A Designer's Portfolio
_________________________________________________________________
No Way Out
Scenic Designer; Properties Designer; Paint Charge
2018 Carver Center; Kalamazoo, MI
This is the true story of the playwright's family who were caught in the unfortunate events happening in Germany starting in 1938. It's a story told through actors reading the actual letters with which the family used to communicate as they became geographically separated trying to escape Hitler's wrath.
Eventually, the family is spread across three different countries, Germany, Bolivia, and the United States, all the while frantically trying to find a way to be together again, expressing their quests and frustrations through the letters.
I was particularly drawn to how informal their written letters to each other were. There were moments where it was just as though they could be sitting comfortably across the dinner table from one another holding casual conversations; like the family had never really been forced to break away from each other. With this idea in mind, I wanted it to seem that while perhaps they were separated in reality, that they were still sitting at the table together and conversing.

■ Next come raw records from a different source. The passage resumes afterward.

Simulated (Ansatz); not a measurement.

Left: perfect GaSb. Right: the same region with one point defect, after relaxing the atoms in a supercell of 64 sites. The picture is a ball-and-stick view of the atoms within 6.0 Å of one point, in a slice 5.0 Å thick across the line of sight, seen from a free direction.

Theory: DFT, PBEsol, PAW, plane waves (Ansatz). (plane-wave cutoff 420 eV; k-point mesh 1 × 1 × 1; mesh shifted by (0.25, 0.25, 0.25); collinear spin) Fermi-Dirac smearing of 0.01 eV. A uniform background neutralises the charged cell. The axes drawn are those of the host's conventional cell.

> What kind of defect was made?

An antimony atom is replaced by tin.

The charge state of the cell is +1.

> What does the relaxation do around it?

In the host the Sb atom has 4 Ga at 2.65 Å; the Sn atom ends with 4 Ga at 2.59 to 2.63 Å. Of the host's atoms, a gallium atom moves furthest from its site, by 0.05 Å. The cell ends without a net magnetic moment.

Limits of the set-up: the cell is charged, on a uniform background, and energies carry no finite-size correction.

All locations are represented in the scenery simultaneously. In one corner, two battered chairs that perhaps were once nice make up Germany. In another corner, two wooden, uncomfortable looking chairs and a plain wooden stool make up Bolivia. Across from Bolivia is the United States with a plush and cozy-looking wing back chair and freshly cut flowers. In the final corner is a single wooden bench that is the concentration camp Buchenwald.
In the center is the family's dining table, dressed in neutral blacks and grays, that represents what is holding them together.
Finally, on the outskirts if two corners, there are a total of four flats painted to mimic spilled ink and blood.